Kate MccGwire graduated from the Royal College of Art in 2004 and has since exhibited all over London, winning a solo show at 2009's Heart of Glass. Her most recent installations are made from thousands of pigeon feathers, flowing water and even a mouldy growth on a wall.
Hello Kate. Why pigeon feathers?
I am currently using pigeon feathers as they come from a bird that is generally reviled - regarded as vermin and referred to as ‘rats with wings’. I started to collect pigeon feathers that moulted from the birds in a shed next to my studio – I realised that they were actually very beautiful.
Layers and overlapping objects seem to be a running theme - with both your feather pieces and the burned book in ‘SEETHE’/ FUME.
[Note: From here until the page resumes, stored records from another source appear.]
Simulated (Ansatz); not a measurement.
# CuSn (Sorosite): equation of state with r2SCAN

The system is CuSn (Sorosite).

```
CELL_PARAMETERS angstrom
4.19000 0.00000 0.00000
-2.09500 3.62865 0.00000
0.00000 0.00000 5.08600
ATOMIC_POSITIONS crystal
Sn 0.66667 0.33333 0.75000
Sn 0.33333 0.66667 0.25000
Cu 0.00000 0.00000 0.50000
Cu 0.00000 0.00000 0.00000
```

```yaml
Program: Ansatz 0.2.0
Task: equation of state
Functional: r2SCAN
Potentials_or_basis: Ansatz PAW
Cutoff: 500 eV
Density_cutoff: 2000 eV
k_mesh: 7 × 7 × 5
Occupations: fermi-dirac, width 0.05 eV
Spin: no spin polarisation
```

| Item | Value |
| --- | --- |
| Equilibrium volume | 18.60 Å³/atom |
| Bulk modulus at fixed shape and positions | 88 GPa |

Yes the layering of the charred paper is similar to that of the feathers – my studio is very near a geese colony and I was astounded to see how similar the layering of feathers on a goose’s back resembles ‘SEETHE’/ FUME. My studio burnt down in 2007 and, where I had stored paper, the edges had become burnt but the internal sheets remained perfectly white. The delicate charred edges fascinated me and after the trauma of the fire destroying my work, I decided that I wanted to be able to control fire. The beauty and delicacy of the layering is somewhat of a happy accident and one that I am working to exploit – I still have further plans for this series of work.
How is your artwork made?
Very much trial and error – playing with everyday/discarded materials.
Where do you get your feathers from - assuming you don't go around plucking pigeons?
I have been very lucky and collect them from numerous sources all over the UK
Tell us about BROOD, one of your installations that was snapped up by Saatchi in 2004?
BROOD was my MA show piece from the RCA Sculpture department – I had been playing with/arranging the several hundred wishbones that I had collected over the years and then I was given the most amazing space for my final show. The wall was 7m x 5.7 m. I worked out that I needed approximately 27,000 bones to cover the entire wall – it took me a about five months to collect that quantity of bones from poultry processors. I received the bones covered in flesh and had to boil them up to clean them. The bones were arranged over the entire wall in a spiral – laid out by eye it assumed a sort of rhythmic pattern. It took 10 days to install at the Saatchi Gallery in the exhibition called Galleon and Other Stories in June 2004
BROOD (DETAIL II) 2007
What have you got planned for your next project?
I am co-curating a show in June called The Space Between at St Pancras Crypt in London. Opening on the 5th of June and running to the 21st, there are nine artists - Marilene Oliver, Annie Cattrell Amanda Couch, Jan Dunning, Richard Ducker, Joy Gerrard, Kate Street, Esther Teichmann and myself. The website will launch soon www.thespacebetween.org.uk.